Rediscovering Creativity: My Journey with Ceramics

Rediscovering Creativity: My Journey with Ceramics

For over twenty years, taking a pottery class was an item on my bucket list. An astrologer friend once told me that I would excel in ceramics and that it would help slow my mind down. Skeptical, I didn't take the advice immediately. Over the years, I pursued a different artistic path, working as a corporate art consultant. This career allowed me to connect with artists and experience the excitement of visiting their studios and marveling at their creative processes.

In 1998, I started my own art consulting company and thrived in that role. However, starting in 2005, life brought a series of heartbreaking losses. My husband and I both experienced the loss of close family members and friends. It took time to process these losses and start living fully again, a journey that began with a trip to the UK. Obsessed with ancient civilizations, I visited megalithic sites like Glastonbury, Avebury, and Stonehenge. The trip reignited my sense of wonder and curiosity about the world.

During our travels, we discovered a quaint cafe on the Isle of Skye, run by three artist friends who created art in the winter and sold it in the summer. This encounter was profoundly inspiring. The thought of making art with friends seemed idyllic. I took a photo of the cafe window and bought a small ceramic bird, which I keep in my studio as a reminder of that moment. A year later, in 2015, I finally enrolled in my first ceramics class at Shemer Art in Scottsdale. I decided to let go of my fears and simply enjoy the process. In that class, I made wonderful friends, and we spent hours working on our projects, discussing everything under the sun.

It was in these classes that I truly realized everyone struggles with their own sorrows and battles. Life isn't easy for anyone, but ceramics made it easier for me. There is a profound satisfaction in creating something you had only imagined. We are all creators, really, and that, I believe, is a fundamental part of being human. I became obsessed and built a small studio behind our house. My husband bought me a kiln for my birthday, and I was more excited about that present than any other I had ever received.

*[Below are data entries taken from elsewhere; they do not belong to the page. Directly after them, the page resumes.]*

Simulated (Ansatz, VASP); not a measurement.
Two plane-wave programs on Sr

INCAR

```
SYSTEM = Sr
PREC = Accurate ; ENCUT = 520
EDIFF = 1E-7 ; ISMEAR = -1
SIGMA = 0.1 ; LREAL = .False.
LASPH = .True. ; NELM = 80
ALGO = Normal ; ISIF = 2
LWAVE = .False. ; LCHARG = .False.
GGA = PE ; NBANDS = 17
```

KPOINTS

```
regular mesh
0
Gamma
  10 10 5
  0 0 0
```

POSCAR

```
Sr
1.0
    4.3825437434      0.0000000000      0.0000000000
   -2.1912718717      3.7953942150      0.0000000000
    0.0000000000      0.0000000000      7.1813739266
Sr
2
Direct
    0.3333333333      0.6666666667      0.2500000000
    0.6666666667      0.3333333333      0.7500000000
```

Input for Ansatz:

I continued creating, never thinking about selling my pieces, despite my background in art sales. Then, an artist I had represented over the years, who had opened her own shop in downtown Phoenix, asked if I wanted to sell some of my pieces in her store. It was intimidating, but I took the plunge, and people bought my work. This experience led me to open my Etsy shop, "Life Like Eden." For me, living a life you love, surrounded by nature, beauty, and friends, doing what you love every day, is Eden.